Currently, setup gets device info as part of setup, while the separate get
device info API also calls setup if the fd is zero. Untangle these two APIs
and make each do one thing, and adjust all existing callers.

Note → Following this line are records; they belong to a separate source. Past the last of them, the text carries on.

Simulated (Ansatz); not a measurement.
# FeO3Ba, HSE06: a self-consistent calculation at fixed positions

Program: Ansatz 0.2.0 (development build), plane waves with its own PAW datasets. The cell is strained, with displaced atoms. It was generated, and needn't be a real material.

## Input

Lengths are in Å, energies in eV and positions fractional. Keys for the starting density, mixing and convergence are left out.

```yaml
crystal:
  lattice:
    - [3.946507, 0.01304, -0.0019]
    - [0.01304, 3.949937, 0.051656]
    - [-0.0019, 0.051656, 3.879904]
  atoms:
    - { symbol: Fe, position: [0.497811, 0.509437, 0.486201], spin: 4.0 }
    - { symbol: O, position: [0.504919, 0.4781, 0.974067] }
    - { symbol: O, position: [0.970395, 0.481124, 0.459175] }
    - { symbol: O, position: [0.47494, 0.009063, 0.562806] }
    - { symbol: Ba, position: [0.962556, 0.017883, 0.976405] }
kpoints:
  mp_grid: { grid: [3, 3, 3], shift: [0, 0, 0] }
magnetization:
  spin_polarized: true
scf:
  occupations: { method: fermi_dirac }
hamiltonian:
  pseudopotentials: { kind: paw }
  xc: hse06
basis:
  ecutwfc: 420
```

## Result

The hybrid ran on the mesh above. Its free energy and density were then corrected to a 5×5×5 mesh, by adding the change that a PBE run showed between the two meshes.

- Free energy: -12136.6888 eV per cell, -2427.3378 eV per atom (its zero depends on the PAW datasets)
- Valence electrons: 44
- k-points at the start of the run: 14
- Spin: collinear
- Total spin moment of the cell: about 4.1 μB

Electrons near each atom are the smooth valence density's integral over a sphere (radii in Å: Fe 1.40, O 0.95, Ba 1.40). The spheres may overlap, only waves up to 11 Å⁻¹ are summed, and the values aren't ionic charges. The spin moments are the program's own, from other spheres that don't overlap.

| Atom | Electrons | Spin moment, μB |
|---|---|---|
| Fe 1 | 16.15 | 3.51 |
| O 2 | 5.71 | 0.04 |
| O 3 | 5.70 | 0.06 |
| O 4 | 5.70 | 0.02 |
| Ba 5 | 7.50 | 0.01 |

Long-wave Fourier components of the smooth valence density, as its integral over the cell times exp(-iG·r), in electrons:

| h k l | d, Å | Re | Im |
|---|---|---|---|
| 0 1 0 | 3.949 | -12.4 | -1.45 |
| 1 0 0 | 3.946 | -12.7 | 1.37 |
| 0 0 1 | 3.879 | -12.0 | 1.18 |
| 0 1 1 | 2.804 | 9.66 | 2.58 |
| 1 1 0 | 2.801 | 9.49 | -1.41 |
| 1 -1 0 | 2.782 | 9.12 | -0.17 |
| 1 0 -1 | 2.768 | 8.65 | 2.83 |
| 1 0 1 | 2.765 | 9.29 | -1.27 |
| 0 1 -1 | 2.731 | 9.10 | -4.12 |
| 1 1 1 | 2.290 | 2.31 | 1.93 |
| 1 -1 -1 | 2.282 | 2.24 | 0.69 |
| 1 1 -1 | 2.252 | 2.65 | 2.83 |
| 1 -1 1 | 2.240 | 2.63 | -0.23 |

Signed-off-by: Anatoly Burakov <anatoly.burakov@intel.com>
---
 drivers/bus/cdx/cdx_vfio.c        | 12 ++++++++--
 drivers/bus/pci/linux/pci_vfio.c  | 18 ++++++++++----
 drivers/bus/platform/platform.c   |  9 ++++++-
 drivers/crypto/bcmfs/bcmfs_vfio.c |  8 ++++++-
 lib/eal/freebsd/eal.c             |  3 +--
 lib/eal/include/rte_vfio.h        | 23 +++++++-----------
 lib/eal/linux/eal_vfio.c          | 40 +++++++++----------------------
 7 files changed, 59 insertions(+), 54 deletions(-)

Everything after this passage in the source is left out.